I first came into contact with the witches during a spontaneous protest that they were holding in front of Romania’s Parliament building. They were outraged by the stand that Roma MP Nicolae Păun’s had taken against such practices and his tabling of a special law to tax incomes from witchcraft activities.

While some of the witches jabbered in front of the cameras about things that would leave most of us speechless, bewitched even, I told the others, aside, that I could assist them communications-wise, but on one condition: that they keep their mouths shut.

As if by magic they fell silent and that is how I got to take part alongside the witches and Nicolae Paun in a televised debate on the draft law I mentioned before.

I won’t bore you with the details of the television debate, but I will tell you that this is how the idea of a documentary on witches came to me.

Last year I left the Festival of Photojournalism in Perpignan earlier than planned. I didn’t want to miss the Roma Festival at Costesti. I had taken part the previous year, but had got there rather late. Suddenly, a woman in the crowd drew my attention. She saw me taking a photograph of her and came up to me to introduce herself: “I am Bratara (bracelet) the witch.” I thought to myself at the time: “This must be a sign,” and I asked for her phone number so I could contact her when I got back to Bucharest.

Not long after that I started working on the project. I had no idea what a witch’s day-to-day life was like. At first, I was worried that all I would get to see would be her reading the tarot cards a couple of times. Little did I know what an interesting and strong woman she would turn out to be. From her childhood in a covered wagon to the respect in which she is held by her very large family, Bratara’s life is like a novel. After a life marked by good times and bad times, today Bratara enjoys a level of respect many non-Roma never dream of.

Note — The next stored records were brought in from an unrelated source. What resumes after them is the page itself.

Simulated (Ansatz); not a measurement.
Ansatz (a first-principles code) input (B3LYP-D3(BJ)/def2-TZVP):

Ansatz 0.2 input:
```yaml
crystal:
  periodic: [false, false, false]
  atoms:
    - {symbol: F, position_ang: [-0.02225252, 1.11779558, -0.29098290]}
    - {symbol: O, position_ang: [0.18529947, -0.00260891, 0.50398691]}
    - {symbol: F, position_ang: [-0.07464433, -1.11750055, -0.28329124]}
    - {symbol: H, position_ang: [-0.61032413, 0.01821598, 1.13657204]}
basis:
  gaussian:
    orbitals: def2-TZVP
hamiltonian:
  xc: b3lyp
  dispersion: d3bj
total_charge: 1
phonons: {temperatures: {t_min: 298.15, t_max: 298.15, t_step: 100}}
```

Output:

After our initial meeting, at which I explained my intentions, the first opportunity to get some work done came when one of her many nieces celebrated her birthday. The biggest surprise of that evening was the unexpected release of Manix, one of Bratara’s sons, who had been taken into custody after getting involved in a scandal instigated by Oana Zavoranu.

Superstitious by nature, Bratara may have thought I brought her luck. Even so, it was not easy to convince her to call me whenever she felt like it and to allow me to do some more work on my project. Little by little, I discovered places I would never have imagined when I started the project: from funerals and exhumations to matchmaking, arraignments before the stabor (the traditional Roma court of justice), and, of course, magical rituals. And eventually I got caught up in this whirl.

In my view the witches play a twofold beneficial role. Firstly, in a society in which people are increasingly lonely, the witch is someone you can communicate with, who listens to you. In a way, she is like a people’s psychologist, always on call. Many people would rather be labelled as believing in magic than go to a psychologist and be labelled as crazy.

Secondly, when you think of Brazil you inevitably think of Voodoo. Why shouldn’t Europe have its own alternative to faraway Brazil when it comes to mysticism? By combining the witch myth with the Dracula myth, we might come up with something that sets us apart and really draws tourists to a Romania, harking back to the way Europe was centuries ago.